In Search of Sturdiness

Posted

I took a break from this series of posts for a couple of days to focus on looking for a new role and because I’ve hit a bit of a roadblock. In the most recent version of the simulation, testers can bounce work back to the development queue if they find bugs:

+----------------+    +-----------+    +------------+    +------------+    +---------+
| task generator | -> | dev queue | -> | developers | -> | test queue | -> | testers |
+----------------+    +-----------+    +------------+    +------------+    +---------+
                            ^                                                   |
                            |                                                   |
                            +---------------------------------------------------+

Tasks that have been sent back for more work always have higher priority than new tasks, but that’s not realistic. What I’d like to model is a system in which re-work is done by the same developer who did the initial work. I can do this by creating a re-work queue for each developer, and use SimPy’s AnyOf operator to select from either queue:

class Developer(Worker):

    def work(self):
        while True:
            rework_get = self.rework_queue.get()
            new_get = self.sim.dev_queue.get()
            result = yield(simpy.AnyOf(rework_get, new_get))

            if rework_get in result.events:
                task = result[rework_get]
                new_get.cancel()
            else:
                task = result[new_get]

Notice that the “get” request for the new-work queue is canceled when there’s re-work to be done. Doing this takes care of the case in which items were available in both queues (which turns out to be very common); I found by trial and error that canceling a “get” request has no effect if the request is still pending, which simplifies the logic a little bit.

So here’s my problem: when there is re-work to be done and the developer is working on a new task, I’d like to interrupt the developer and have them do re-work, then resume their previous task; in other words, I’d like re-work to take immediate precedence over new work. However, if the developer is already doing re-work, I don’t want to interrupt them.

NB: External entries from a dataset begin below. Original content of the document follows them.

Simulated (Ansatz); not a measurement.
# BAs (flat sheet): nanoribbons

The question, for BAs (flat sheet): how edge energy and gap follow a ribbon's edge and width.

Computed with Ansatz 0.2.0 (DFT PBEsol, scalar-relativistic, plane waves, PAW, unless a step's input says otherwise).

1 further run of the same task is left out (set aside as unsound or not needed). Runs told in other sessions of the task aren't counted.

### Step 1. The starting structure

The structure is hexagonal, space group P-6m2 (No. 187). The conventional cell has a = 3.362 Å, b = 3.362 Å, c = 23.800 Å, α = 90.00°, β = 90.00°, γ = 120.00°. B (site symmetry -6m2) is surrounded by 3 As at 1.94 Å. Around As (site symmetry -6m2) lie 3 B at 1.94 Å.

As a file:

SimPy supports interrupts: if you have a process p, you can call p.interrupt() to throw an exception into it. The process can catch this and do whatever it wants:

def p():
    while True:
        try:
            normal operation
        except simpy.Interrupt:
            interrupt handler

So now what? As near as I can figure, when a developer is interrupted, it checks to see whether it’s already doing re-work or not. If it is, it puts the task associated with the re-work interrupt in its re-work queue. If not, it puts the (new) task it’s working on in the re-work queue and switches tasks. Hm, that means the developer’s queue has to be a priority queue so that re-work takes precedence over new work. And we need to keep track of time spent so far on each task. And there’s probably at least one corner case I haven’t thought of yet, because this is a concurrent system with interrupts and there are always corner cases.

A few final thoughts:

  1. The title of this post is “In Search of Sturdiness” because I think that word best sums up what I’m looking for. I don’t care all that much if a solution is elegant or graceful or clever; I want something sturdy because I want to make more changes to the simulation and I don’t want to have to come back and re-design this part.

  2. AI tools aren’t much help here, at least not the ones I’ve tried. They’re good at generating plausible answers, but this situation needs one that’s right as well.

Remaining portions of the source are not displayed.